God I love this place.
posted by HopperFan at 10:14 PM on May 11, 2010


Wow!
posted by Artw at 10:22 PM on May 11, 2010


Heh... that wasn't one of the pages I had a hand in. But I remember it... Adams penciled the book rather lightly on plate-finish board... so damn easy to smear that stuff... no tooth to it at all...
posted by Guy_Inamonkeysuit at 6:14 AM on May 12, 2010


Really? I would have thought rendering an extra camera, as Pixar are doing with their re-releases, would be cheaper than the false 3D, which is pretty involved for such a crappy effect.
posted by Artw at 6:53 AM on May 12, 2010


Dammit. Wrong Thread.
posted by Artw at 6:54 AM on May 12, 2010


This is one I worked on...

So is this...

As I recall, Terry Austin did most of the background work, but I got about a dozen pages. I worked hard to retain as much of the "dry brush" sense of Adams' pencils as possible.
posted by Guy_Inamonkeysuit at 7:01 AM on May 12, 2010 [2 favorites]
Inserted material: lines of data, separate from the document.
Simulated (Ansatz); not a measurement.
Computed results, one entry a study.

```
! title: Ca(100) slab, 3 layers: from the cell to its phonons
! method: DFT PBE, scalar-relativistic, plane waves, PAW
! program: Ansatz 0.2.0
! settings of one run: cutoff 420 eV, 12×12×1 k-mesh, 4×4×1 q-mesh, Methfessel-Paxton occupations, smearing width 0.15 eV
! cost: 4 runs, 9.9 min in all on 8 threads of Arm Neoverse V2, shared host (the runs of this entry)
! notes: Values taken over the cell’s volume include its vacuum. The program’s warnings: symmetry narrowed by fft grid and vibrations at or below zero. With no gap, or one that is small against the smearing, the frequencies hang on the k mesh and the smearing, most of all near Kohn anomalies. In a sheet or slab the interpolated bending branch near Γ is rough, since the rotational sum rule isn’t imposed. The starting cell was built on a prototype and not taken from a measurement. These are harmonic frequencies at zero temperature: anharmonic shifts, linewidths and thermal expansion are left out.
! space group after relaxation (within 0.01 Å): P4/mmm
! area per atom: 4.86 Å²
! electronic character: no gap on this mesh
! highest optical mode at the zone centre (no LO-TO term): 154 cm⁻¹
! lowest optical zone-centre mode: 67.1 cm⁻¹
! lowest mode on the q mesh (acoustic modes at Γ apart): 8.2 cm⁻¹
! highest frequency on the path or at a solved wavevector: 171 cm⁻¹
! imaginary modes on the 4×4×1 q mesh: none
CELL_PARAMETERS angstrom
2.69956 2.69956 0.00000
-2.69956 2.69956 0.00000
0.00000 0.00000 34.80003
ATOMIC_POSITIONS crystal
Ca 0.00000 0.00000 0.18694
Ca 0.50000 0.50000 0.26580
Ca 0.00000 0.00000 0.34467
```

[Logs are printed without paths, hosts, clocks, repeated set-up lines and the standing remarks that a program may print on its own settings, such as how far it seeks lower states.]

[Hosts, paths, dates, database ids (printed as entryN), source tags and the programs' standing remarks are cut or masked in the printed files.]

For something that really should be incredibly stupid, that really is a fine comic.
posted by Artw at 7:12 AM on May 12, 2010


oh man, that was back when people used to let superhero capes drape properly. it shouldn't be so foreign to see supes' cape drape off his back and yet... here I am wondering where his wind machine got off to.
posted by shmegegge at 8:50 AM on May 12, 2010


I always wonder at the significance of DC being so cape-heavy and Marvel being so cape-light. I’d say it was down to Marvel being formed in the 60s rather than the 30s, but check out the Timely stuff - not a lot of capes.